Converts perf.data to Gecko Profile Format, a format readable by both the Perfetto UI and Firefox Profiler. View the profile provides more information on both options.

Usage:

# Record a profile of your application
$ ./app_profiler.py -p simpleperf.example.cpp

# Convert and gzip.
$ ./gecko_profile_generator.py -i perf.data | gzip > gecko-profile.json.gz

Then open gecko-profile.json.gz in https://ui.perfetto.dev/ or https://profiler.firefox.com/.

report_sample.py

report_sample.py converts a profiling data file into the perf script text format output by linux-perf-tool.

This format can be imported into:

Perfetto
FlameGraph
Flamescope
Firefox Profiler, but prefer using gecko_profile_generator.py.
Speedscope

# Record a profile to perf.data
$ ./app_profiler.py <args>

# Convert perf.data in the current directory to a format used by FlameGraph.
$ ./report_sample.py --symfs binary_cache >out.perf

$ git clone https://github.com/brendangregg/FlameGraph.git
$ FlameGraph/stackcollapse-perf.pl out.perf >out.folded
$ FlameGraph/flamegraph.pl out.folded >a.svg

stackcollapse.py

stackcollapse.py converts a profiling data file (perf.data) to Brendan Gregg's “Folded Stacks” format.
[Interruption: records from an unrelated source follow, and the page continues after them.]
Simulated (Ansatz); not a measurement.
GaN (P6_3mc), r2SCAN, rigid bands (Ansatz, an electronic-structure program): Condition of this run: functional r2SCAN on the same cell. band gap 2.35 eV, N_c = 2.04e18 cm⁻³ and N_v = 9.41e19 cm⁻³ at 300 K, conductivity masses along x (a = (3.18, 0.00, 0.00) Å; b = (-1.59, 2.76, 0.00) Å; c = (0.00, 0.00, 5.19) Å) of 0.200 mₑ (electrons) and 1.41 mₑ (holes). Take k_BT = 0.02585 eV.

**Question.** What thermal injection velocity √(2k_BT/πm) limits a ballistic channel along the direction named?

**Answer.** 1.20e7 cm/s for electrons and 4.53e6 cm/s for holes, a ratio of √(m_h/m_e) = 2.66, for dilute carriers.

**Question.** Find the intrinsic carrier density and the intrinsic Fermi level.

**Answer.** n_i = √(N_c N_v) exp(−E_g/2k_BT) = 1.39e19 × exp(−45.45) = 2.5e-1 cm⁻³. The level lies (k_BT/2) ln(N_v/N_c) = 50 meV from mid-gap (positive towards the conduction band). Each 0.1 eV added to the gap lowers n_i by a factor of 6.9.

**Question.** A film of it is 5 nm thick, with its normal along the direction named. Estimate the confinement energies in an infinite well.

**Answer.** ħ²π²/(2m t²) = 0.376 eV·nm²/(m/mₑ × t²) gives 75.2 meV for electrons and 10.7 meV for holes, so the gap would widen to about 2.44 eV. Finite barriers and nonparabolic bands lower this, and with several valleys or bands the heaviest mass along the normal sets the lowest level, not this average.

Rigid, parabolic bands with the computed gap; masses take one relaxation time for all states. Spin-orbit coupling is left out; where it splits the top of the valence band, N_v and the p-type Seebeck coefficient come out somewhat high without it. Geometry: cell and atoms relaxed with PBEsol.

Folded Stacks are lines of semicolon-delimited stack frames, root to leaf, followed by a count of events sampled in that stack, e.g.:

BusyThread;__start_thread;__pthread_start(void*);java.lang.Thread.run 17889729

All similar stacks are aggregated and sample timestamps are unused.

Folded Stacks format is readable by:

The FlameGraph toolkit
Inferno (Rust port of FlameGraph)
Speedscope

Example:

# Record a profile to perf.data
$ ./app_profiler.py <args>

# Convert to Folded Stacks format
$ ./stackcollapse.py --kernel --jit | gzip > profile.folded.gz

# Visualise with FlameGraph with Java Stacks and nanosecond times
$ git clone https://github.com/brendangregg/FlameGraph.git
$ gunzip -c profile.folded.gz \
    | FlameGraph/flamegraph.pl --color=java --countname=ns \
    > profile.svg

report_etm.py

report_etm.py generates instruction trace from profiles recorded with the cs-etm event.

Example use:

# Record userspace-only trace of /bin/true.
$ ./app_profiler.py -r "-e cs-etm:u" -nb -cmd /bin/true
# Download binaries to use while decoding the trace.
$ ./binary_cache_builder.py --every
# Generate instruction trace.
$ ./report_etm.py

report_fuchsia.py

report_fuchsia.py generates Fuchsia Trace from ETM trace with timestamps that can be viewed with Perfetto or on https://magic-trace.org/. The trace shows how the stack changes as time progresses. This is not always easy to do, and the script might fumble on traces where the stack is changed in unusual ways.

It can be used like this:

# Record userspace-only trace of /bin/true with timestamps.
$ ./app_profiler.py -r "-e cs-etm:u --record-timestamp" -nb -cmd /bin/true
# Download binaries to use while decoding the trace.
$ ./binary_cache_builder.py --every
# Generate instruction trace.
$ ./report_fuchsia.py

Make sure that --record-timestamp is used when recording the trace on the device. Without timestamps, report_fuchsia.py will generate an empty trace.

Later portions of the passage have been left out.